Softball: Oswego’s eight-run third inning leads to win in Class 4A third place game over Mundelein

The Panthers win first state tournament game in program history

Members of the Oswego softball team pose with the  Class 4A third place trophy on Saturday, June 8, 2024 at the Louisville Slugger Sports Complex in Peoria.

PEORIA – After three straight low-scoring games, Oswego knew it had to resort back to the play style that got it to this point.

Piling on runs.

And with the score tied 3-3 heading into the bottom half of the third inning in the Class 4A third place game against Mundelein, that’s exactly what happened

“Once one of them gets started and gets that big hit, it’s like a parade,” Oswego coach Paul Netzel said. “As coaches, we’re starting to accept that it’s a possibility.”
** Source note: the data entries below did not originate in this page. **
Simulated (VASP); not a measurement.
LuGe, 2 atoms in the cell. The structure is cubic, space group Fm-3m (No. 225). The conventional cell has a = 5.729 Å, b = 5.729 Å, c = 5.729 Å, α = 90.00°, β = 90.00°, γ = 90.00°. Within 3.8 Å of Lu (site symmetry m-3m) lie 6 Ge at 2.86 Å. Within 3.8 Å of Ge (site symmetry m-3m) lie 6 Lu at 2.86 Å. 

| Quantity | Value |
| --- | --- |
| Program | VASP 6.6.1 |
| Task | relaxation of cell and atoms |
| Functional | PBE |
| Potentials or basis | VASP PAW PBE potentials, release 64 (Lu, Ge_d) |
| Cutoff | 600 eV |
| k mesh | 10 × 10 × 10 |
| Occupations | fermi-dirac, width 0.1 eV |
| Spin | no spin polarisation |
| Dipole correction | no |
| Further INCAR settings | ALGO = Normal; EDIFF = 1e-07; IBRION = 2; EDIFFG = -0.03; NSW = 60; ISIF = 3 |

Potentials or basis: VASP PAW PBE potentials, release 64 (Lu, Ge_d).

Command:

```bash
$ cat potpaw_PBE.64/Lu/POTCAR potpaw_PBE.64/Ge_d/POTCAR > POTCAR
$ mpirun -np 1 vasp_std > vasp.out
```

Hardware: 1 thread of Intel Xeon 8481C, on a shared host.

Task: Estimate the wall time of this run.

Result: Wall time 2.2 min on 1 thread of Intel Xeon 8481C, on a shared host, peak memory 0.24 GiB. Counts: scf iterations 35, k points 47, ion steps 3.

The Panthers put up eight runs in the inning off of nine hits to lead them to a 12-7 victory over the Mustangs for the program’s first ever win in the state tournament to secure a third place finish and cap off a historic season.

Of the eight runs that came in the inning, seven of them came with two outs. Kaylee LaChappell got the two-out rally going after slapping a two-run triple down the left field line to push the score to 6-3.

“It hit the best spot of the barrel and it just kept going,” LaChappell said. “As I was running I was just thinking ‘Oh my gosh, this is great. This is what we needed.’”

Oswego's Jaelyn Anthony smacks a hit against Mundelein during the Class 4A third place game on Saturday, June 8, 2024 at the Louisville Slugger Sports Complex in Peoria.

After that, the hits just kept coming for the Panthers, who finished the season with a program-best 29 wins. The Panthers finished the game with 17 hits, with LaChappell, Marissa Moffett, Kiyah Chavez and Jaelynn Anthony each finishing the game with three hits.

After only managing four hits in the 2-1 loss to eventual state champion St. Charles North in Friday’s state semifinal, Netzel said that while the loss stuck with the coaches for quite a bit, the players managed to move on from it a bit quicker.

“We’re already here. We’ve already made history as a team, whether we got first or fourth,” Moffett said. “That was the mentality that we had.”

Oswego started the game off hot, getting five of its first six batters on base. Aubriella Garza got the first run on the board after drawing a walk with the bases loaded. Two batters later, Anthony lined a two-run double to give the Panthers an early 3-0 advantage.

“We knew that we wanted to score in every inning and that we needed to outperform the other team each inning,” Anthony said.

Mundelein (36-3) wouldn’t go down quietly, though. After loading the bases for the second time in three innings, the Mustangs tied the game in just two pitches in the third inning. Lillian Scardicchio was hit by a pitch with the bases loaded and a wild pitch scored two more runs.

After seeing the score get drawn at 3-3, Netzel made a move to the bullpen for the first time all postseason and put Garza on the mound, who immediately forced a double play to end the threat.

“We weren’t expecting them to hit our pitchers as well as they did,” Netzel said. “I was a little upset that we just got lackadaisical to give up those three runs and I put her in to lock it down and stop the bleeding.”

Oswego's Rhiana Martinez and Marissa Moffett react after scoring a run against Mundelein during the Class 4A third place game on Saturday, June 8, 2024 at the Louisville Slugger Sports Complex in Peoria.

Garza would give up two runs in both the fourth and fifth innings to the Mustangs, with only two of those runs earned. But Anthony returned to the circle in the sixth inning and closed the door with two scoreless innings.

“I knew that I just had to do a job and help my team out any way that I could,” Anthony said.

Despite losing two key leadoff hitters in Moffett and LaChappell to graduation, who leave the program at No. 1 and 2 respectively on the team’s all-time run scorers, the Panthers will return a majority of their starters for the 2025 season.

And after getting their first taste of the state title this season, the goal is already set for the next.

“We want that first place trophy next year,” Netzel said. “The girls are already talking about it. You can’t always get it on your first shot, but we have the experience and know what it takes to get there.”